Errant Notions Part Two: Misfiring the Biblical Canon

The second in a series of posts examining common arguments and assumptions about the doctrine called “biblical inerrancy,” the claim that the entire Bible is without error in all that it affirms.

Some Christians assume that canonization was an indication and perhaps even a function of the Bible’s inerrancy. We are so far removed from the world and church which produced our canon, we presume a great deal about what it even means to have a canon. We might easily imagine that the texts of the Bible had been subjected to some kind of lab test for infallibility and stamped either “BIBLE” or “HERESY” by church technicians. In reality, canonization is not about the inerrancy or divinity of the texts, but about ownership and authority. A canon is a “standard” or a “measure,” and the biblical canon is the standard by which certain texts are designated as belonging to the church. These are our texts, and not some others. But the journey to a Christian canon was far more fluid, subjective, and “open source” than we might imagine.

Canon Criteria

Christian communities in the second century CE were geographically scattered and had no mass market publishing or real-time correspondence between them. Each community had their own apostolic leaders, their own storytellers, their own scribes and, eventually, their own texts. These included gospels, letters, creeds, hymns, histories, legends, and apocalypses. No two communities had the same collection, and each considered its own library to be authoritative and sacred. These contained the books we know and cherish as “the Bible,” some that we study as “apocrypha,” and many that are now lost to history.
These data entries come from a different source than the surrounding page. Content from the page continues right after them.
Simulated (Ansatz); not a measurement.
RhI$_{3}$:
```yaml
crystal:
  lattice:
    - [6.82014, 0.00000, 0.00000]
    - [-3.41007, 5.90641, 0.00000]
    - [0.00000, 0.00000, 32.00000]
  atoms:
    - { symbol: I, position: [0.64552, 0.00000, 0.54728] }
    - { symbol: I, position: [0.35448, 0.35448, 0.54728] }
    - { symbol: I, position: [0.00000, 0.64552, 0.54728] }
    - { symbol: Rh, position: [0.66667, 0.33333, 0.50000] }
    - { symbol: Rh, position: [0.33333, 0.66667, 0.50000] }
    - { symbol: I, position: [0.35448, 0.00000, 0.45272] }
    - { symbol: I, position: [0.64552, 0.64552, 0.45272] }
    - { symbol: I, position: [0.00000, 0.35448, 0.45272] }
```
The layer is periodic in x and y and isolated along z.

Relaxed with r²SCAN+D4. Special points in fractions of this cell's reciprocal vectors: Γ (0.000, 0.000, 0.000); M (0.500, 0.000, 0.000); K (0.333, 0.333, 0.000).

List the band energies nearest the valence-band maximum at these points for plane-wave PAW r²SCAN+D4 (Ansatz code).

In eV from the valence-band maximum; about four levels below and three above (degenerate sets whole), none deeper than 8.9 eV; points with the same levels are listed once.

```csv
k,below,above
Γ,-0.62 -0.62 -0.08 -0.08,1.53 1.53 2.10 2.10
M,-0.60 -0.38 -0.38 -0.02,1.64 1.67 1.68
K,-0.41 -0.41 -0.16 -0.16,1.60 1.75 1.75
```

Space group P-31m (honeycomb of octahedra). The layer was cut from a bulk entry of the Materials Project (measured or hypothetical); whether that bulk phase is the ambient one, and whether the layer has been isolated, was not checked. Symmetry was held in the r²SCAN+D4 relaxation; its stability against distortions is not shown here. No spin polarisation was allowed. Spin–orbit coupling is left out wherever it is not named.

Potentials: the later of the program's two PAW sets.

Later in the second century, as the church grew in numbers and began to organize itself as a governed network of communities, and as a stream of “orthodox” Christian doctrine emerged, canonization became a necessary project. The process of forging the canon involved debates and decision making by prominent presbyters, who developed a set of criteria for determining which books might make the grade. These included:

  • Which texts were the most widely read and copied?
  • Which texts were older?
  • Which texts were most likely to be authentic works of apostles or companions of apostles?
  • Which texts best conformed to the emerging orthodoxy?
  • Which texts were least likely to be used to proliferate heresies?

There is nothing scandalous or unexpected about these guidelines if you are familiar with the early history of the church. For the purpose of our discussion, however, we note that each rule represents a subjective criteria based on the judgment of a human thinker which implicitly acknowledges the subjective human origins of all the texts in question. Even as the goal of the process was to identify trustworthy and authoritative documents, the only means of selection was for human beings to employ collaborative personal discernment. These decisions were made by people, concerning books written by people.

The Long, Rough Road to a Canon

The process of canonization, as subjective as it was, was also drawn out and often contentious. It took two more centuries for the canon-as-we-know-it to solidify, and debates continue to this day. (I gave a quick overview of the history of the canon in this podcast.) On the one hand, the orthodox canon was never very different from the collection of 27 books we read today. At the same time, small variations and ongoing disagreements indicate that a very different form of Christianity might have taken shape if not for the tenacity of some opinionated church fathers. Here are some eye-opening facts:

  • The first known Christian canon was actually developed in 140 CE by a man later branded a heretic. Marcion of Sinope assembled his own (butchered) collection of texts which conformed to his very eccentric docetic views. Some scholars speculate that this was the impetus for the creation of an official orthodox canon.
  • Early versions of an orthodox canon from the second century contain books like the Letter of Barnabas and the Apocalypse of Peter. The former is a virulently anti-Jewish screed and the latter features a grotesque vision of the torments of hell that goes far beyond anything in our Bible in detail and cruelty.
  • In the 16th century Martin Luther expressed a desire to remove four books he found either offensive (Hebrews and Revelation) or inadequate (James and Jude). Ultimately he decided to respect the historical canon, but Lutheran Bibles still group these books together at the back.
  • The Letter to the Hebrews was canonized because it was believed to be another epistle of Paul, and Revelation was accepted as a work of John the son of Zebedee (the “Beloved Disciple”). Scholarly consensus now considers both attributions to be mistaken, and some in the church have called for those books to be removed. Technically, the church has the authority to alter the canon at any time, but it is highly unlikely that this will ever happen.
  • Uncanonized books were not burned or repudiated, they were simply not transmitted as part of the canon proper and so most disappeared with time. Many remained beloved by their communities of origin and some have been preserved as apocrypha or deuterocanon.

Reliable and Material, But Not Inerrant

The effort to produce an orthodox canon of Christian texts was a monumental undertaking drawing on the full resources of the early church, and we are its beneficiaries. However, we cannot delude ourselves that decisions made by fallible humans in centuries long past relieve us of our obligation to engage the texts of the canon today with diligence and humility. The canon is a gift from our forerunners, a robust and living witness to Christian origins. These books did not fall from the sky (unless dropped from a lofty window).

Nothing in the history of the canon suggests that Christians should not trust the decisions of the church fathers and receive the books of the Bible as authentic and reliable witnesses to the earliest traditions of the church. At the same time, the clearly subjective and contentious nature of the process means that canonization cannot possibly speak to the Bible’s inerrancy. The canon does not represent divinely assured infallibility, but the result of human collaboration to reach a consensus decision. This is a story about a community forging its own identity. That they did so with God’s blessing and under the guidance of His spirit is a matter of belief, hope, and trust.